Voice in Catcher in the Rye: “The reason I was standing way up on Thomsen Hill”

Voice is perhaps the biggest player in J.D. Salinger’s Catcher in the Rye.  Holden Caulfield is an overpowering force of rich-kid anger, disillusionment, and alienation.  But what seems so brilliant to me about Salinger’s portrayal of Holden is his contradictory existence.  On the one hand Holden hates everyone, yet he wants to be liked.  He is confident with hooking up with girls, yet innocent and virginal.  He’s intelligent, but fails at just about everything he does.  He is, in almost every scene, a giant contradiction.
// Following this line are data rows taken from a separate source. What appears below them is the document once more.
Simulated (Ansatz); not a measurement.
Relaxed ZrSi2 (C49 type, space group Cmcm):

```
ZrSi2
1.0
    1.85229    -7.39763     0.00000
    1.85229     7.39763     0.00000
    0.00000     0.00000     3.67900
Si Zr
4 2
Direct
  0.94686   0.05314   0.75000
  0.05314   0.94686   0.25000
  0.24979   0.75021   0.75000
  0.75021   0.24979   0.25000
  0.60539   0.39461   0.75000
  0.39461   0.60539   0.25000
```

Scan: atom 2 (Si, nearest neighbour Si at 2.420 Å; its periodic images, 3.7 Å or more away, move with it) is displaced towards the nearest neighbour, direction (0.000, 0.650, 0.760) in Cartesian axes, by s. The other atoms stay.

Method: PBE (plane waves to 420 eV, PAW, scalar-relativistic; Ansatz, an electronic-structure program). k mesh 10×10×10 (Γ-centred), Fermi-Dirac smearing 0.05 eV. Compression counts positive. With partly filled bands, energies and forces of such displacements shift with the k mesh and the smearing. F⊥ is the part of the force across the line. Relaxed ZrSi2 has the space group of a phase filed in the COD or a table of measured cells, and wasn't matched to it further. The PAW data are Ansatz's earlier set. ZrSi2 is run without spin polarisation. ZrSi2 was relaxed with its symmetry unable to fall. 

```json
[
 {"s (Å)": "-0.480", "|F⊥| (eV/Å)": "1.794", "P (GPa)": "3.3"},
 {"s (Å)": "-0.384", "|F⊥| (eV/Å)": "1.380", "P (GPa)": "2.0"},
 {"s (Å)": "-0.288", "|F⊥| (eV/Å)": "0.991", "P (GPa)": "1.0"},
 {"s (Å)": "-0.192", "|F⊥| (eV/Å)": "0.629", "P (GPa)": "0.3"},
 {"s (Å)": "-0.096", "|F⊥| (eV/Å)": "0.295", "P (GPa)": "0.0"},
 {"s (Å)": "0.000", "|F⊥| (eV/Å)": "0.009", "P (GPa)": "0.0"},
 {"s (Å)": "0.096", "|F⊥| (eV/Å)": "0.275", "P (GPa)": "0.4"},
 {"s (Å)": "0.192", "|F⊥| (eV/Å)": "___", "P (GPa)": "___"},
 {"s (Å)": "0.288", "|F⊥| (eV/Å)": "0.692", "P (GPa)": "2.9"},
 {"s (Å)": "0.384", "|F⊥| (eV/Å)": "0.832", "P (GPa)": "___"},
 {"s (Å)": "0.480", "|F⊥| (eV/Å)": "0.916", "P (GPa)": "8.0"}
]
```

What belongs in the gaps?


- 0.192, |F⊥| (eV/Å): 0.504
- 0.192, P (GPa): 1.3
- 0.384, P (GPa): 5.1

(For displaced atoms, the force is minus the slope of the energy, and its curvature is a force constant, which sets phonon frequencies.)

What I love about this is  how Salinger, through his unreliable narrator, captures not only the conflicting values and behaviors of Holden and teenagers in general, but all of us.  We all lie to ourselves constantly.  We say our health is important, but we smoke.  We say school is a top priority, but we play video games instead of studying.  We say we’re fine even when we just chipped a tooth and our bank account is empty.  Self-denial and contradiction is a natural part of human existence.

As a writer, I wonder how one creates a believable character with so many inconsistencies.  To me, the following paragraph, just a few pages into the novel, offers clues:

The reason I was standing way up on Thomsen Hill, instead of down at the game, was because I’d just gotten back from New York with the fencing team.  I was the goddamn manager of the fencing team.  Very big deal.  We’d gone in to New York that morning for this fencing meet with McBurney School.  Only, we didn’t have the meet.  I left all the foils and equipment and stuff on the goddamn subway.  It wasn’t all my fault.  I had to keep getting up to look at this map, so we’d know where to get off.  So we got back to Pencey around two-thirty instead of around dinnertime.  The whole team ostracized me the whole way back on the train.  It was pretty funny, in a way.

Everyone knows if you’re the manager of a team you don’t have the talent to actually be on the team.  But Holden forcefully re-frames it the other way–“the goddamn manager” . . . “Very big deal.”  I’m important, he’s saying, self-preservation intact.  But his importance is still threatened: he left the equipment on the subway.  Major error.  The fencing meet is forfeited because of his irresponsibility.  Yet he pulls out the number one survival mechanism of adolescence: Denial.  “It wasn’t all my fault.”  We’ve gone from “big deal,” to major screw up, to not “my fault” in ten seconds flat.  But there’s more.  “The whole team ostracized me.”  I bet they did.  This would kill the self-esteem of any normal kid, and it probably is killing Holden’s too, but Holden’s ability to deflect is not shaken.  In fact, like any teenager trying to save his dignity he immediately distances himself from his most recent colossal failure.  “It was pretty funny, in a way.”  And once again we’re heading in the other direction.  Up and down, in and out, seemingly so disparate but convincingly whole–and all in one tiny paragraph.  That’s pretty nifty.